It’s surprising that even on a cold, Wednesday evening, this many people have gathered inside the moody, dim-lit Biltmore Cabaret. Up first, replacing Tender Forever from Olympia who were slated to open, is Tanya Davis from Halifax. It’s impossible not to make the Cat Power comparison, especially with Davis’ shy, quiet demeanor and sugary smooth voice. She makes eye contact with the crowd and speaks to us between songs, despite the fact that the room is buzzing with loud chatter. The dance floor is empty and a semi-circle of candlelit tables surround her, which makes this set seem like a beatnik convention and I’m surprised when people don’t clap in unison after each song ends.

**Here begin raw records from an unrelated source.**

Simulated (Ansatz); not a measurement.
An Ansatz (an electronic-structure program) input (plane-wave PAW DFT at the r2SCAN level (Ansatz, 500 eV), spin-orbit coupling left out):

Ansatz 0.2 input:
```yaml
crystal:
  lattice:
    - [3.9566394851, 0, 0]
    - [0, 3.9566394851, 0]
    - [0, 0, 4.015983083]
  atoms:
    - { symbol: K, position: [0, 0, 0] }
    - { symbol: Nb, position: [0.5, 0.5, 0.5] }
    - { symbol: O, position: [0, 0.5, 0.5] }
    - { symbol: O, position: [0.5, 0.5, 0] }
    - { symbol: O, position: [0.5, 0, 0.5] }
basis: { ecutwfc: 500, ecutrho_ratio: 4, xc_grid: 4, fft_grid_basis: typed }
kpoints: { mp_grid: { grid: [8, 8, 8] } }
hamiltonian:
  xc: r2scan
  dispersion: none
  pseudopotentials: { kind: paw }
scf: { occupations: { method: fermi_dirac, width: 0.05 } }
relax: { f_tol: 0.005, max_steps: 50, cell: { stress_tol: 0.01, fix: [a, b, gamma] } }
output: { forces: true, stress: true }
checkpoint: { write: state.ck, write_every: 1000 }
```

Vancouver’s E.S.L. don’t play often, but when they do, they can fill venues with loyal followers. Tonight is no exception. The beatniks storm the stage, abandoning conversations and the crowd are now greeted by four very talented women who can play their instruments so well, they almost seem like extra appendages. E.S.L.’s set is a multi-genre experience spanning jazz, ska (maybe just because of the trumpet) and hip-hop. The crowd loses their shit when cellist Cris Derksen jumps up from her beastly instrument to front a cover of the Beastie Boys’ “Girls”. The band then keeps with the pace and breaks into a new song I can only assume is called “Super Bass”.
The crowd soaks it in and tries to keep up, especially with the die-hards in the middle who are bouncing around and smiling like Cheshire cats on speed. Looking around, it seems like everyone knows each other. If you aren’t in the loop, it’s a little like being at a slumber party you weren’t invited to.
Rae Spoon takes the stage around 11:30 p.m. and graces us with humble, appreciative banter as well as sharp talent that has a lot of the room speechless and most of the earlier chatter erased. People crowd around the stage for Spoon’s much anticipated set. The backing tracks played behind Spoon’s reverb-soaked guitar and luscious voice bring life to the evening, despite their inanimate presence. Spoon stops one early track prematurely as it plays out and says, simply, “Fuck that. It’s over.” Everyone cheers and Spoon takes their well-earned place as one of Canada’s most adored indie musicians.
This party is all about 2012’s I Can’t Keep All Of Our Secrets, which is Spoon’s latest record and soon to be their most acclaimed. Stepping into some unfamiliar territory, Spoon explains some of the new sounds on stage. “This song has a little bit of Leonard Cohen in it—at least in its production—and I’m pretty excited about that.” Spoon goes on to describe a song written with Berlin’s Alexandre Decoupigny as a “German folk song” and warns us of another; “Don’t get scared. I sound possessed in this one.”
Sometimes sounding like Talking Heads, other times like Cocteau Twins, Spoon jumps from one catchy song to another. At the end of the set, we’re told that the latest album was inspired by Girls Rock Camp. Spoon laughs and says, at GRC, “You just do whatever the eff you want. So now I’m fucking up solos all over Canada.”